This taskpools will be used in a highly security-sensitive blockchain application targeted at resource-restricted devices hence desirable properties are:

Ease of auditing and maintenance.
- Formally verified synchronization primitives are highly-sought after.
- Otherwise primitives are implemented from papers or ported from proven codebases that can serve as reference for auditors.
Resource-efficient. Threads spindown to save power, low memory use.
Decent performance and scalability. The CPU should spent its time processing user workloads and not dealing with threadpool contention, latencies and overheads.

Example usage

# Demo of API using a very inefficient π approcimation algorithm.

import
  std/[strutils, math, cpuinfo],
  taskpools

# From https://github.com/nim-lang/Nim/blob/v1.6.2/tests/parallel/tpi.nim
# Leibniz Formula https://en.wikipedia.org/wiki/Leibniz_formula_for_%CF%80
proc term(k: int): float =
  if k mod 2 == 1:
    -4'f / float(2*k + 1)
  else:
    4'f / float(2*k + 1)

proc piApprox(tp: Taskpool, n: int): float =
  var pendingFuts = newSeq[FlowVar[float]](n)
  for k in 0 ..< pendingFuts.len:
    pendingFuts[k] = tp.spawn term(k) # Schedule a task on the threadpool a return a handle to retrieve the result.
  for k in 0 ..< pendingFuts.len:
    result += sync pendingFuts[k]     # Block until the result is available.

proc main() =
  var n = 1_000_000
  var nthreads = countProcessors()

  var tp = Taskpool.new(num_threads = nthreads) # Default to the number of hardware threads.

  echo formatFloat(tp.piApprox(n))

  tp.syncAll()                                  # Block until all pending tasks are processed (implied in tp.shutdown())
  tp.shutdown()

# Compile with nim c -r -d:release --threads:on --outdir:build example.nim
main()

API

The API follows the spec proposed here https://github.com/nim-lang/RFCs/issues/347#task-parallelism-api

The following types and procedures are exposed:

Taskpool:

type Taskpool* = ptr object
  ## A taskpool schedules procedures to be executed in parallel

proc new(T: type Taskpool, numThreads = countProcessor()): T
  ## Initialize a threadpool that manages `numThreads` threads.
  ## Default to the number of logical processors available.

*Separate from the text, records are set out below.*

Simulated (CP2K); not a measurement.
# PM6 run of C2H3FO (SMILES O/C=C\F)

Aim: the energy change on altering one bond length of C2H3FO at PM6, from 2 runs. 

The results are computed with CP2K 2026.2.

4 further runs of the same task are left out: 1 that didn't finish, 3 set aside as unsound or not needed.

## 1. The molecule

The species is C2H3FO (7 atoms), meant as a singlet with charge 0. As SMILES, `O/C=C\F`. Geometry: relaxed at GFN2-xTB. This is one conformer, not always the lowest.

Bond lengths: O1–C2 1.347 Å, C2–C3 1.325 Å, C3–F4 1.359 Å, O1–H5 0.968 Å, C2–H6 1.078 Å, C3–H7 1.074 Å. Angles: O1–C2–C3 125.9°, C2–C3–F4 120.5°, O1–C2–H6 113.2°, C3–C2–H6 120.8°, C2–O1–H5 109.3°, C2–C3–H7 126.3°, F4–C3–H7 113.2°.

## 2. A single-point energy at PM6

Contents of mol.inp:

proc syncAll*(pool: Taskpool) =
  ## Blocks until all pending tasks are completed.
  ##
  ## This MUST only be called from
  ## the root thread that created the taskpool

proc shutdown*(tp: var TaskPool) =
  ## Wait until all tasks are completed and then shutdown the taskpool.
  ##
  ## This MUST only be called from
  ## the root scope that created the taskpool.

macro spawn*(tp: TaskPool, fnCall: typed): untyped =
  ## Spawns the input function call asynchronously, potentially on another thread of execution.
  ##
  ## If the function calls returns a result, spawn will wrap it in a Flowvar.
  ## You can use `sync` to block the current thread and extract the asynchronous result from the flowvar.
  ## You can use `isReady` to check if result is available and if subsequent
  ## `spawn` returns immediately.
  ##
  ## Tasks are processed approximately in Last-In-First-Out (LIFO) order

In practice the signature is one of the following

proc spawn*(tp: TaskPool, fnCall(args) -> T): Flowvar[T]
proc spawn*(tp: TaskPool, fnCall(args) -> void): void

Flowvar, a handle on an asynchronous computation scheduled on the threadpool

type Flowvar*[T] = object
  ## A Flowvar is a placeholder for a future result that may be computed in parallel

func isSpawned*(fv: Flowvar): bool =
  ## Returns true if a flowvar is spawned
  ## This may be useful for recursive algorithms that
  ## may or may not spawn a flowvar depending on a condition.
  ## This is similar to Option or Maybe types

func isReady*[T](fv: Flowvar[T]): bool =
  ## Returns true if the result of a Flowvar is ready.
  ## In that case `sync` will not block.
  ## Otherwise the current will block to help on all the pending tasks
  ## until the Flowvar is ready.

proc sync*[T](fv: sink Flowvar[T]): T =
  ## Blocks the current thread until the flowvar is available
  ## and returned.
  ## The thread is not idle and will complete pending tasks.

Non-goals

The following are non-goals:

Supporting GC-ed types with Nim default GC (sequences and strings). Using no GC or --gc:arc, --gc:orc or --gc:boehm (any GC that doesn't have thread-local heaps).
Having async-awaitable tasks
Running on environments without dynamic memory allocation
High-Performance Computing specificities (distribution on many machines or GPUs or machines with 200+ cores or multi-sockets)

Comparison with Weave

Compared to Weave, here are the tradeoffs:

Taskpools only provide spawn/sync (task parallelism).
There is no (extremely) optimized parallel for (data parallelism)
or precise in/out dependencies (events / dataflow parallelism).
Weave can handle trillions of small tasks that require only 10µs per task. (Load Balancing overhead)
Weave maintains an adaptive memory pool to reduce memory allocation overhead, Taskpools allocations are as-needed. (Scheduler overhead)

License

Licensed and distributed under either of

MIT license: LICENSE-MIT or http://opensource.org/licenses/MIT
Apache License, Version 2.0, (LICENSE-APACHEv2 or http://www.apache.org/licenses/LICENSE-2.0)

at your option. This file may not be copied, modified, or distributed except according to those terms.